An estimated 250,000 soldiers under 18 - some as young as 5 years old - are serving in wars around the world, according to a report Thursday by Save the Children.

The report counted 33 armed conflicts, many of them civil wars, where children have been fighting this year.

Save the Children is promoting a U.N. pact that would raise the minimum recruitment age to 17. The 1979 Convention on the Rights of the Child sets the age at 15, but not all countries follow it.

“Even a generation ago, battlefield weapons were heavy and cumbersome,” the report said. “The development of lightweight automatic weapons - archetypically, but by no means exclusively, the Soviet AK47 - has transformed the capacity of children to serve as combatants.”

Some of the weapons weigh less than seven pounds.

Young soldiers include girls as well as boys.

“The girl soldiers were stationed at the front in all military actions, and so bore the brunt of any casualties,” said a case study on Cambodia, quoted in the report.

The use of girls as suicide bombers was cited in Sri Lanka and Lebanon.
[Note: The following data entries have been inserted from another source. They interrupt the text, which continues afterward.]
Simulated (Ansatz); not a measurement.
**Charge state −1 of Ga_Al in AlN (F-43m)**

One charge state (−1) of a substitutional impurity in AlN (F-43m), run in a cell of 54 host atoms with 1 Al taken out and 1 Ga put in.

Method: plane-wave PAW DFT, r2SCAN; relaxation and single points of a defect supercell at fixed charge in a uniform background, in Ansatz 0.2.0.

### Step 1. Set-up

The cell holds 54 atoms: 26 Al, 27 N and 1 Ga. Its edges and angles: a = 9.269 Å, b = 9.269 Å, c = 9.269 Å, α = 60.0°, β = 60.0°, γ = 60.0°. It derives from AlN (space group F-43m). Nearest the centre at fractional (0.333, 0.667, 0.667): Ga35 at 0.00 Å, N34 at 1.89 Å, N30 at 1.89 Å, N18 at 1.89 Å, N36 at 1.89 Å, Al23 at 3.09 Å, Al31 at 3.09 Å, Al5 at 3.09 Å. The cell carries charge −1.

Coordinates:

Sexual abuse of both girls and boys was widely reported.

“Soon after recruitment the girls are divided up and allocated to rebel men to be their ‘wives,”’ said the report on Uganda.

A study of pro-communist forces in Afghanistan between 1978 and 1982 said:

“Child soldiers were encouraged/ forced to render sexual services, perform dance in public and do robbery. Performing dance in public according to the Afghan culture codes is regarded as a strong negative act.”

The report - “Children: The Invisible Soldiers” - quotes from 27 such studies on fighting in countries from Afghanistan to the former Yugoslavia. It was written by Rachel Brett and Margaret McCallin of the Quaker United Nations Office in Geneva and the International Catholic Child Bureau.

Save the Children describes itself as a nonprofit, nonpolitical, nonsectarian organization working in 41 countries.

“We must not close our eyes to the fact that child soldiers are both victims and perpetrators,” retired Archbishop Desmond Tutu of South Africa wrote in an introduction.

“They sometimes carry out the most barbaric acts of violence. But no matter what the child is guilty of, the main responsibility lies with us, the adults.”

Most of the child soldiers are in Africa, but many are in Asia and Latin America.

At least one 5-year-old was reported in Khmer Rouge forces in Cambodia and another in Sierre Leone, while 7-year-olds were found in paramilitary groups in Sudan and among the Kurdish rebels in Turkey.

Children of 11 and 12 were said to have been found both in the army and guerrilla forces in Guatemala.

Usually, children are not deliberately sought as soldiers, the report said, but armies need soldiers and children are easier to recruit.